U.S.-Russia Relations: Sliding towards Permanent Antagonism?

On February 14, 2018, the Fletcher Initiative on Religion, Law, and Diplomacy was pleased to host a talk by Dr. Nikolas Gvosdev.

Since the end of the Cold War, every U.S. president has taken office promising to improve U.S.-Russia relations — only to be disappointed. Given the current trajectory of relations between Russia and the United States, Dr. Gvosdev discussed how capable the two countries are of finding common ground. He asked which changes — especially in political systems — might lead to different results. Finally, he explored the influence of religion in these evolving systems. One year in for the Trump administration, and on the eve of Russia’s presidential elections, Dr. Gvosdev provided an enlightening assessment of the dysfunctional relationship between Washington and Moscow.

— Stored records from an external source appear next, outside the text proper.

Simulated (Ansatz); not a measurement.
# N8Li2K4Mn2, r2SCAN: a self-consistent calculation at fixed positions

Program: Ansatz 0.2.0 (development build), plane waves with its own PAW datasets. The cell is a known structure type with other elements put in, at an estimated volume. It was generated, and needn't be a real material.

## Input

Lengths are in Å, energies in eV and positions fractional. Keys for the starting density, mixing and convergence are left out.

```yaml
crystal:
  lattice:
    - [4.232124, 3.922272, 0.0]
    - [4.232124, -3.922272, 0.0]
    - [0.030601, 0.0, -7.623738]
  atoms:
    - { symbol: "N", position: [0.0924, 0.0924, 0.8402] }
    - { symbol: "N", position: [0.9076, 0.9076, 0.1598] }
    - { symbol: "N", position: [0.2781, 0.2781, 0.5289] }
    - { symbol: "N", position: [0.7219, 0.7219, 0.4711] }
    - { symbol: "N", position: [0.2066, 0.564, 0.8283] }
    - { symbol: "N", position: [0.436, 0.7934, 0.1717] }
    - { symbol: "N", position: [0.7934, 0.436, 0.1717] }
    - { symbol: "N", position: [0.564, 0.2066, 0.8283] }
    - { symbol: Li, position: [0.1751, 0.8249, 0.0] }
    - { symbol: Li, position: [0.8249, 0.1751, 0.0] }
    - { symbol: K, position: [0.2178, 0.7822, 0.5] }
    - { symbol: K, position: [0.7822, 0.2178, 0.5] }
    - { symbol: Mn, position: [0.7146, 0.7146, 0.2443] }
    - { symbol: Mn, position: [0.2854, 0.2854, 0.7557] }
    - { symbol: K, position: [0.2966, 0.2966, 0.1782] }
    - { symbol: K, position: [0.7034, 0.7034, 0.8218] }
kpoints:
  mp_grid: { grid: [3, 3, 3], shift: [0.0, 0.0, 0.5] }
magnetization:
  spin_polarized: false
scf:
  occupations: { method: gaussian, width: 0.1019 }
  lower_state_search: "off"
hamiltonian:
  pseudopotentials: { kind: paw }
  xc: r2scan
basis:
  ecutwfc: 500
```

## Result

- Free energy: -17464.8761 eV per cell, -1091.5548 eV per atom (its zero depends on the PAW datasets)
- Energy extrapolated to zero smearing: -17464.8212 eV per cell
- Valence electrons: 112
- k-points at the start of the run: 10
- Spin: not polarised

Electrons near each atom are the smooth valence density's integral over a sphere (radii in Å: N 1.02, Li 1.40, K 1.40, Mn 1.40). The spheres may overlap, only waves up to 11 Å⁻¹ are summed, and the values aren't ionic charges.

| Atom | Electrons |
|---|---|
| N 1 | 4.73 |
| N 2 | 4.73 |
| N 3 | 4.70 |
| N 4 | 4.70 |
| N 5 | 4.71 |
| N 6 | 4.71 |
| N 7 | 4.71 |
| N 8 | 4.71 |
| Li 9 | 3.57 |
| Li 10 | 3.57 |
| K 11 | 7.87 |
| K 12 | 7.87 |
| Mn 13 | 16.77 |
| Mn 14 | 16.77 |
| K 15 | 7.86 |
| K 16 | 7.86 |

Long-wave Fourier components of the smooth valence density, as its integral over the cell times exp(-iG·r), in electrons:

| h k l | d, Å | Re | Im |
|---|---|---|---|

Nikolas Gvosdev is Professor of National Security Affairs, holding the Captain Jerome E. Levy Chair in Economic Geography and National Security at the U.S. Naval War College in Newport, Rhode Island. He was formerly the Editor of The National Interest magazine and a Senior Fellow at The Nixon Center in Washington, D.C. Gvosdev received his doctorate from St Antony’s College, Oxford University, where he studied on a Rhodes Scholarship. A frequent commentator on Russian and Eurasian affairs, his work has appeared in such outlets a Foreign Affairs, The Financial Times,The Los Angeles Times, and Orbis, and he has appeared as a commentator on CNN, Fox News, MSNBC, National Public Radio, and BBC. He is the co-author of US Foreign Policy and Defense Strategy: The Rise of an Incidental Superpower, and the co-author of Russian Foreign Policy: Vectors Sectors and Interests. He holds a non-residential fellowship with the Foreign Policy Research Institute.